A recent joint initiative between the Federal Trade Commission (FTC) and charity officials in every state demonstrates the extent of inter-governmental agency cooperation with respect to charity regulation. 

The recently announced "Operation Donate with Honor" is an inter-agency enforcement action involving the FTC, NASCO, and law enforcement officials and charity regulators from every state, focused on fraudulent charities that induce donors by falsely promising that their donations will support veterans and active duty servicemembers. As a result of the action, the FTC and various states have entered into settlements with several purported charities and their leadership that, among other requirements, ban the individual defendants from soliciting charitable contributions and prohibit them from participating in charity management and oversight of charitable assets. The FTC and NASCO collaborated on a similar national charity fraud action in 2015.
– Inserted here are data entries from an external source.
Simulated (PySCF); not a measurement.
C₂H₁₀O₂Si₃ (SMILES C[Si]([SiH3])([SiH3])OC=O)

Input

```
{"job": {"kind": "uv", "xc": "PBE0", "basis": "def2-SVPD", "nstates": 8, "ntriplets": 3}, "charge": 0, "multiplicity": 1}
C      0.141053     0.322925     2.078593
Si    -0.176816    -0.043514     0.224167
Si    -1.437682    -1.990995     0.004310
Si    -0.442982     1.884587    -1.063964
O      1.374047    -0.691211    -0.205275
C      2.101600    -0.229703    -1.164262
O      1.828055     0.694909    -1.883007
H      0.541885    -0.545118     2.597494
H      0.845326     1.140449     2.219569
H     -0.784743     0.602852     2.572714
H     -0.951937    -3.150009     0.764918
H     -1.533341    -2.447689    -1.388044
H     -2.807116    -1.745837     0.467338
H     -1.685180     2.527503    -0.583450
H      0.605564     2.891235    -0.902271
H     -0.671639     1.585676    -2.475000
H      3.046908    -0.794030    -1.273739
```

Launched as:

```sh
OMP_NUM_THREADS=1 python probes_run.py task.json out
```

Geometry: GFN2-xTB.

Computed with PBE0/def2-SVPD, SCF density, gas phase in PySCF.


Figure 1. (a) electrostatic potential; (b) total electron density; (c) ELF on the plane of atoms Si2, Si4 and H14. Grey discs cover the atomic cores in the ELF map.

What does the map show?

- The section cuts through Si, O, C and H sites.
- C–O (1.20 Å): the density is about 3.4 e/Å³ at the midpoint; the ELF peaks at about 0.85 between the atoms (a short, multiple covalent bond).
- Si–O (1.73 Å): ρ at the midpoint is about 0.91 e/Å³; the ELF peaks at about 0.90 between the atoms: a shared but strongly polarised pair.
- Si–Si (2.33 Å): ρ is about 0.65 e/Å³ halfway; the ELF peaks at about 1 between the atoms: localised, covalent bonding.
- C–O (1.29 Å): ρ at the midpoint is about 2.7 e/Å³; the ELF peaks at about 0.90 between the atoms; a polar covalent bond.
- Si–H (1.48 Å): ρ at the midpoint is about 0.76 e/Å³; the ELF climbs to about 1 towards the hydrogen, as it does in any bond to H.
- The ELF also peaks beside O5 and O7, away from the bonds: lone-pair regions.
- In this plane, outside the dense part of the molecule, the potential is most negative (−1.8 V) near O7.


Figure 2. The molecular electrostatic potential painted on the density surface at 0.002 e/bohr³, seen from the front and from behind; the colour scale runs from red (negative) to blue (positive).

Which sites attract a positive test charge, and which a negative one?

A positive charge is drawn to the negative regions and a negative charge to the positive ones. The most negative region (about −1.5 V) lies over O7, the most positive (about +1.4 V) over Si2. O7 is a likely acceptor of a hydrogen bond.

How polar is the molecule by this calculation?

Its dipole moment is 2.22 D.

Several lessons to nonprofit health care systems arise from this initiative. First is that state and federal agencies will cooperate to address what they identify as widespread violations of law involving actual or purported charities. Second is that this cooperation extends to activities conducted across state lines (e.g., the activities of a multi-state health care system). Third is that such cooperation at the federal level is not limited to the FTC; Internal Revenue Code Section 6104(c) permits the Internal Revenue Service  to notify state officials when an organization fails to qualify for exemption or its exemption is revoked (see, e.g., the "Bishop Estate" controversy). While the circumstances prompting such inter-agency cooperation are usually egregious in nature, avenues for such cooperation do exist.